BY JEFF NACHTIGAL, Californian staff email@example.com
Energy Manager Steve Tolin is always on the lookout for ways to coax more energy savings in the Kern High School District.
A brand new, efficient air-chilling unit might save the district thousands over its lifespan, but many more efficiencies can be gleaned through careful inspection.
So Tolin spends time on the little stuff: sticking lightweight, data-logging thermometers on computers to track energy use; considering a motion sensor on a Pepsi machine light for nighttime shutoff; and talking up the value of closing a door or shutting off a computer monitor on his regular visits to campuses.
It all adds up.
“We're saving millions with nickels,” Tolin said.
Energy efficiency isn't new — KHSD has saved more than $1.1 million through PG&E rebates since 1990. But with big state budget cuts looming, KHSD and other school districts are focusing on energy savings:
• Two years ago, the Rosedale Union School District took an aggressive look at its energy use. Everyone joined the effort to conserve, said John Mendiburu, assistant superintendent of business.
“The motivation was seeing money turned around and given back to the classroom, support, staff and for supplies,” he said.
Students at Centennial and Rosedale North elementary schools recycle paper, and the money earned goes back to their schools.
The energy saved equaled 1.5 teaching positions this year, Mendiburu said.
• By changing how it measures and tracks its HVAC and lighting systems, Fruitvale School District cut $99,000 from its utility bill last year, said Brian Prine, director of maintenance, operations and transportation.
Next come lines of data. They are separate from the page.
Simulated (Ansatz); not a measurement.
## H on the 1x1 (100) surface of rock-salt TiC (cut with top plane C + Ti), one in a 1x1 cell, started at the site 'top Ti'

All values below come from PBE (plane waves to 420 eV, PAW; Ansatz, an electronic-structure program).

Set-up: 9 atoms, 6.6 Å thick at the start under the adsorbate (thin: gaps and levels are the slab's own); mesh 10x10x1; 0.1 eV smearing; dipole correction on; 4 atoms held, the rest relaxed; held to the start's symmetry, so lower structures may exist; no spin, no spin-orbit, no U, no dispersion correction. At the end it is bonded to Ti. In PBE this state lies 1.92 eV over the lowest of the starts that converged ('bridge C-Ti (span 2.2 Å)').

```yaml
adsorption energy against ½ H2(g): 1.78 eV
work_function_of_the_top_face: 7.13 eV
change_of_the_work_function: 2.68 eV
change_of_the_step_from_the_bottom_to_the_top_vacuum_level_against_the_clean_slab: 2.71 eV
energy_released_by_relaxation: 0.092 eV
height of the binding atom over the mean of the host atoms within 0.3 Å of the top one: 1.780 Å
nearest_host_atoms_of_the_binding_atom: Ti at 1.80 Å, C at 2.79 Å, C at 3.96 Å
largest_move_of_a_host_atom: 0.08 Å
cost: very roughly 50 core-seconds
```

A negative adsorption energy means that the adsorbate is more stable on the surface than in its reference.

• KHSD contracts with a consulting company to help it find identify savings. The $50,000 per month cost isn’t cheap but saves much more: in one 43-month period, the district shaved $7 million off its $25 million bill.
• If the heat is too high in a Bakersfield City school, temperatures in all 42 schools can be adjusted from a new central thermostat system.
Two months ago, the district installed automatic shutdown software on all its 4,475 workstations, saving $10,735 over one month, with the cost of software covered by a PG&E rebate, said spokesman Steve Gabbitas.
• The chiller loop project at Bakersfield College will connect three buildings so air is cooled by one chiller unit, instead of one unit for each building. The project will cost about $500,000, but seven years of utility bill savings will cover the cost.
After that, the savings are “all gravy,” said Rick Wright, Interim director of planning and facilities and a former president of the college.
• Cal State Bakersfield is adjusting its cleaning schedule so custodians will sweep and mop partly during regular university hours so lights don’t have to burn all night.
“Intuitively we think it will save us energy, on the non-technical side of savings,” said Pat Jacobs, assistant vice president of facilities.
CSUB also plans to install solar panels mounted on the rooftops of parking canopies to generate the equivalent amount of energy as removing about 5,900 automobiles from the road, according to the school.
Kern High schools haven’t gone solar because it hasn’t been viable fiscally, said Bill Voss, KHSD director of business.
But solar options may change soon for KHSD and other districts. CSUB hosts a solar conference for schools this week.
Once the infrastructure is in place, the people side of energy management comes into play, said PG&E spokeswoman Cindy Pollard.
“It's how you use the commodities. Where you set your thermostat,” said Pollard.
That’s where Steve Tolin comes in.
“If you need it, use it, but when you’re done with it, turn it off,” Tolin tells people.